January 28, 2008 / 4:17 PM / 12 years ago

PREVIEW-What the Fed is considering at its meeting

* What: The Federal Reserve’s policy-setting Federal Open Market Committee meeting

* When: Jan. 29-30; statement expected around 2:15 p.m. (1915 GMT) on Wednesday

* Expectations for 50 basis point cut in federal funds rate target; size of rate cut may depend on market conditions

By Tamawa Kadoya

NEW YORK, Jan 28 (Reuters) - After a tumultuous week for global stock markets that triggered an emergency rate cut by the Federal Reserve, Wall Street expects the central bank to follow through with more easing this week.

The biggest rate cut in more than 23 years last Tuesday signaled that the Fed will take an aggressive easing stance to prevent the “tail risks” of economic slowdown and financial market turmoil from spreading.

Most dealers expect the Fed to cut the benchmark federal funds rate by 50 basis points to 3.00 percent on Wednesday, while not ruling out a smaller 25 basis point reduction.

“The Fed will likely err on the aggressive side (of easing),” said Dean Maki, chief economist at Barclays Capital in New York. “It is very concerned about addressing downside risks quickly and ... risk is tied into the stock market.”

The FOMC will also see some new voting members from this meeting, as regional Fed presidents rotate each year. Some analysts expect a dissent if the Fed cuts, as some members may be uncomfortable about inflation.

Following are some factors Fed policy-makers are considering:


The Fed slashed interest rates by three-quarters of a percentage point on Tuesday. It also cut the discount rate by 75 basis points to 4 percent.

The European Central Bank and the Bank of England kept rates steady this month.

On Dec. 12, major central banks including the Fed, ECB and the British, Canadian and Swiss central banks jointly announced steps to address rises in interbank lending rates.

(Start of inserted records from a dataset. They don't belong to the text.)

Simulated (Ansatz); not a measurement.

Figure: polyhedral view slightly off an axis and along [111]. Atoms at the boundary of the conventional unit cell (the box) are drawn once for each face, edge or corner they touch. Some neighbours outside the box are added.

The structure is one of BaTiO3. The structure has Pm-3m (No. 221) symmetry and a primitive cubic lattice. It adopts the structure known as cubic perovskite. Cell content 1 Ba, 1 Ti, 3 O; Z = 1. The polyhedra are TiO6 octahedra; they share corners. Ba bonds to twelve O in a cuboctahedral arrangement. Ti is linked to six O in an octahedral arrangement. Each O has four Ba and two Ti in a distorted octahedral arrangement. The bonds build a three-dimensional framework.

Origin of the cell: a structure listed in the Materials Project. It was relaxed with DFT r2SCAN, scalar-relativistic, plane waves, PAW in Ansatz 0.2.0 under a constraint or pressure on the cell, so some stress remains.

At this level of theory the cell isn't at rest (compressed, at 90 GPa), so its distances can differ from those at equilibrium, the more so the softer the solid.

As part of the initiative, the Fed created a Term Auction Facility to provide funds more smoothly to banks. It has auctioned $100 billion worth of funds through the facility, which would continue “as long as necessary to address elevated pressures in short-term funding markets.”

Interbank market rates have fallen as year-end funding pressures have eased, and TAF provided an extra source of funding.

Global stock markets continued to falter on Monday on concerns about a weakening economy. U.S. stock indexes have been down more than 10 percent since the start of the year.


Various data deteriorated in December. The unemployment rate jumped to a two-year high to 5 percent in December, and payrolls hardly grew. Fed officials characterized the jobs report as “disappointing.” The January jobs report will be released on Friday.

The Institute of Supply Management’s index of national factory activity fell to 47.7 in December.

The Philadelphia Fed’s index for business activity in the Mid-Atlantic region, seen as a precursor to national activity, plunged to minus 20.9 in January.

Housing starts fell 14.2 percent in December to the lowest pace in more than 16 years while building permit activity also dropped to levels not seen since early 1993.

Retail sales fell unexpectedly in December, stoking concerns of recession.

Preliminary gross domestic product data for the last quarter of 2007 will be released on Wednesday. Economists expect growth to have slowed to a median 1.2 percent.


The Bush administration and Congress agreed on a $150 billion stimulus package, focusing on tax rebates for individuals and families as well as incentives for business investment.

Bernanke said fiscal action could be helpful if done quickly, as fiscal and monetary stimulus together would provide broader support for the economy.


FOMC statement, Jan. 22: “The Committee took this action in view of a weakening in the economic outlook and increasing downside risks to growth.

“Appreciable downside risks to growth remain. The Committee will continue to assess the effects of financial and other developments on economic prospects and will act in a timely manner as needed to address those risks.”

Fed Chairman Ben Bernanke, Jan. 17: “Incoming information has suggested that the baseline outlook for real activity in 2008 has worsened and that the downside risks to growth have become more pronounced.

“We stand ready to take substantive additional action as needed to support growth and provide adequate insurance against downside risks.”

For a summary of recent comments by Fed policy-makers, see [ID:nN18336216]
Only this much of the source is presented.